From: Akihiko Odaki <akihiko.odaki@daynix.com>
To: "Philippe Mathieu-Daudé" <philmd@linaro.org>,
"Peter Xu" <peterx@redhat.com>
Cc: "Eduardo Habkost" <eduardo@habkost.net>,
"Marcel Apfelbaum" <marcel.apfelbaum@gmail.com>,
"Yanan Wang" <wangyanan55@huawei.com>,
"John Snow" <jsnow@redhat.com>,
"BALATON Zoltan" <balaton@eik.bme.hu>,
"Jiaxun Yang" <jiaxun.yang@flygoat.com>,
"Nicholas Piggin" <npiggin@gmail.com>,
"Daniel Henrique Barboza" <danielhb413@gmail.com>,
"David Gibson" <david@gibson.dropbear.id.au>,
"Harsh Prateek Bora" <harshpb@linux.ibm.com>,
"Alexey Kardashevskiy" <aik@ozlabs.ru>,
"Michael S. Tsirkin" <mst@redhat.com>,
"Alex Bennée" <alex.bennee@linaro.org>,
"Fabiano Rosas" <farosas@suse.de>,
"Paolo Bonzini" <pbonzini@redhat.com>,
"David Hildenbrand" <david@redhat.com>,
"Thomas Huth" <thuth@redhat.com>,
"Laurent Vivier" <lvivier@redhat.com>,
qemu-devel@nongnu.org, qemu-block@nongnu.org,
qemu-ppc@nongnu.org
Subject: Re: [PATCH v2 09/15] memory: Do not create circular reference with subregion
Date: Mon, 8 Jul 2024 17:41:24 +0900 [thread overview]

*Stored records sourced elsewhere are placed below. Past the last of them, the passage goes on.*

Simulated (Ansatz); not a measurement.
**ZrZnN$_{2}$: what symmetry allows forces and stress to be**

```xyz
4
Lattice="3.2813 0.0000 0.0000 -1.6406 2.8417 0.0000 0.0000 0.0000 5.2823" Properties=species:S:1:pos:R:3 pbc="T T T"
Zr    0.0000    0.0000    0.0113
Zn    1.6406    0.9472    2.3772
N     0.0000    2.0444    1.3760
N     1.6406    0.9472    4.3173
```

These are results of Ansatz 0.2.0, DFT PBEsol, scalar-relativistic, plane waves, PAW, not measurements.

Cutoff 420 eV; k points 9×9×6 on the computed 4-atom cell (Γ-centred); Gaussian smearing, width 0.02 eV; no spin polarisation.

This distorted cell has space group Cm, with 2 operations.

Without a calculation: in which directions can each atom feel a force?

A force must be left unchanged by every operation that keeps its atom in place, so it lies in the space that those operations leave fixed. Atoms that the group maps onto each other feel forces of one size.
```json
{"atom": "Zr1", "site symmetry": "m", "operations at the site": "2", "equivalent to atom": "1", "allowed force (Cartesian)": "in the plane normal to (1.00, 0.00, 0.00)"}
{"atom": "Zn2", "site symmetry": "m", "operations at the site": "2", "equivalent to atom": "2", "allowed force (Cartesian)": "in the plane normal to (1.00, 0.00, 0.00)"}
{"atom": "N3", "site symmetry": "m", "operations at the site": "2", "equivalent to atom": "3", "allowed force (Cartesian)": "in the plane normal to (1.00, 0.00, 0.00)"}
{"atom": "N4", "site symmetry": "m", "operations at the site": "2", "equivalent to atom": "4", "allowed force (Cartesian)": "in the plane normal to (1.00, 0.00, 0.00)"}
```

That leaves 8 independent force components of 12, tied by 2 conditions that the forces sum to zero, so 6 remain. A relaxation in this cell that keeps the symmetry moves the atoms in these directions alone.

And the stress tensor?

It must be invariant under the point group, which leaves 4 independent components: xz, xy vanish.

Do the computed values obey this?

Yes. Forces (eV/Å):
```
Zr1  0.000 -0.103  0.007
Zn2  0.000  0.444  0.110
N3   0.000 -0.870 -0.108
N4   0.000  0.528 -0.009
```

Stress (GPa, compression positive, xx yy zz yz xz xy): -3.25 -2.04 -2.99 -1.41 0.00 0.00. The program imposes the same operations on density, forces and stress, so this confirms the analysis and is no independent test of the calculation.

Message-ID: <8ac3dd7a-13fb-438b-a45e-afd7c4ec370b@daynix.com> (raw)
In-Reply-To: <f52c6660-3a1c-449e-93c0-07e4cefebef3@linaro.org>
On 2024/07/08 17:06, Philippe Mathieu-Daudé wrote:
> On 6/7/24 13:59, Akihiko Odaki wrote:
>> On 2024/07/03 2:44, Peter Xu wrote:
>>> On Thu, Jun 27, 2024 at 10:37:52PM +0900, Akihiko Odaki wrote:
>>>> A memory region does not use their own reference counters, but instead
>>>> piggybacks on another QOM object, "owner" (unless the owner is not the
>>>> memory region itself). When creating a subregion, a new reference to
>>>> the
>>>> owner of the container must be created. However, if the subregion is
>>>> owned by the same QOM object, this result in a self-reference, and make
>>>> the owner immortal. Avoid such a self-reference.
>>>>
>>>> Signed-off-by: Akihiko Odaki <akihiko.odaki@daynix.com>
>>>> ---
>>>> system/memory.c | 11 +++++++++--
>>>> 1 file changed, 9 insertions(+), 2 deletions(-)
>>>>
>>>> diff --git a/system/memory.c b/system/memory.c
>>>> index 74cd73ebc78b..949f5016a68d 100644
>>>> --- a/system/memory.c
>>>> +++ b/system/memory.c
>>>> @@ -2638,7 +2638,10 @@ static void
>>>> memory_region_update_container_subregions(MemoryRegion *subregion)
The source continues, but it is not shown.